This post is a little backwards, so if you want a look into the December 24th debauchery, skip this sentimental stuff and go straight down to where you see the alien holding a glass of wine.
Since I don’t personally know anyone who was born on December 25th, I typically take the day to either ride my bike on reduced-traffic roads and/or visit with family. Today I drove down to Drew, Mississippi, where my grandmother (on my Mom’s side) lives. We eat large quantities of various casseroles, then everyone rolls around on the furniture like colicky horses and “visits” for a while before dispersing.
Granny, Aunt Scarlett, and Mom (front to back)…
Several cousins (l-r) Brad, Brittany, Aunt Georgia, Brad’s Wife, Brent, and his wife (the hair in the foreground):
We agreed that Brent (who works as a crop duster pilot) and I used to be “the bad ones,” but now, his kid has taken over that role. Probably so, considering I thought she was cute, and I normally have a strong dislike of anyone under the age of 20.
Uncle Johnny and the “new” bad one along with Uncle Pete and my dad…
And yes, hate on it all you want… Those ARE house shoes, and exactly zero f***s were given.
My family is great, though often times when I visit, I feel like Roger from American Dad.
Yesterday, the foldies (nickname for any non-bike shop employee) celebrated making it though nearly 1 month of being really busy (good thing they don’t work in the bike shop, where we’re generally slammed from the first day of spring until the first time the temperature drops under 50). Everyone in the store gets to let their proverbial hair down a little, have a catered lunch sandwich, and drink a beer or two. This year, Matt Robbins put his PT training to the test in checking out all of Boyd’s vertebrae injuries:
After that, the atmosphere was electric. Like a tazer.

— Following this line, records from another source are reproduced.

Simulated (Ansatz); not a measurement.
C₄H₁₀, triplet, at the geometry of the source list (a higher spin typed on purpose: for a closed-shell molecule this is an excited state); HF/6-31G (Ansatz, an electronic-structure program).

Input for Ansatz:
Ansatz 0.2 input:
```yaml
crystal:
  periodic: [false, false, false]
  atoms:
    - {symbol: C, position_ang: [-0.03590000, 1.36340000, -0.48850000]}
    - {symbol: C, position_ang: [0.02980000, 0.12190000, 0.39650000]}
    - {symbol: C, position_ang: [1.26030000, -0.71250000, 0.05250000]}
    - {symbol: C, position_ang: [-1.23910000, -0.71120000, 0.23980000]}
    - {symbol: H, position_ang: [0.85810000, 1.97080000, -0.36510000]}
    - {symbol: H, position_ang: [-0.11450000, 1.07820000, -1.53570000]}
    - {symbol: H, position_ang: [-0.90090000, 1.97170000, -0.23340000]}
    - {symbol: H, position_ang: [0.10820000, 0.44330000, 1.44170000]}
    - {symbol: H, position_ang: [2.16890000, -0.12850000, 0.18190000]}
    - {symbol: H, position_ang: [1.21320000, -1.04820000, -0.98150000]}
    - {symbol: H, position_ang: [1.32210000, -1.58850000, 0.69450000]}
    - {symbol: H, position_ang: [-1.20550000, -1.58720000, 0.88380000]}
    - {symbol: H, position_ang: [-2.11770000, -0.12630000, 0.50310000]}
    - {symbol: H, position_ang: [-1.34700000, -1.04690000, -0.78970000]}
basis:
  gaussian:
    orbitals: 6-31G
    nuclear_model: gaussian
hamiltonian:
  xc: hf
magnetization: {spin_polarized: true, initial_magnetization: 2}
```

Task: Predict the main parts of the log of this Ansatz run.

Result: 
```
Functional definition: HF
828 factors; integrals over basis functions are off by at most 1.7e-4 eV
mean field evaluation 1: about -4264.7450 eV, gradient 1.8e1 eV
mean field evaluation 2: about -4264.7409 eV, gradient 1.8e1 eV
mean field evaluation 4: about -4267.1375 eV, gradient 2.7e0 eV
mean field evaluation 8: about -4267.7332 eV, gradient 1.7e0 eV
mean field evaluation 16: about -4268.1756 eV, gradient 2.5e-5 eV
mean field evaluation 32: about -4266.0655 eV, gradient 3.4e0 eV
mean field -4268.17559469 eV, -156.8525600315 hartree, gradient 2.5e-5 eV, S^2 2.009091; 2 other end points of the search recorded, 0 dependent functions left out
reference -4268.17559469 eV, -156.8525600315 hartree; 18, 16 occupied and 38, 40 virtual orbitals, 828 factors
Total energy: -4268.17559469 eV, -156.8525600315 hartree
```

When I left work, Matt and I took off for a little night ride. He rode Death Bike 3000 for the first time… it basically did OK, unless he had to pedal harder than 300 watts:
I guess he still has a little work to do on that one.
Basically, a good two days of laying off a little and pretending like I’m a “normal” person instead of someone who is systematically repeating a cycle of destroying herself with intervals and recovering just enough to rinse and repeat. Tonight, whiskey. Tuesday, back to work.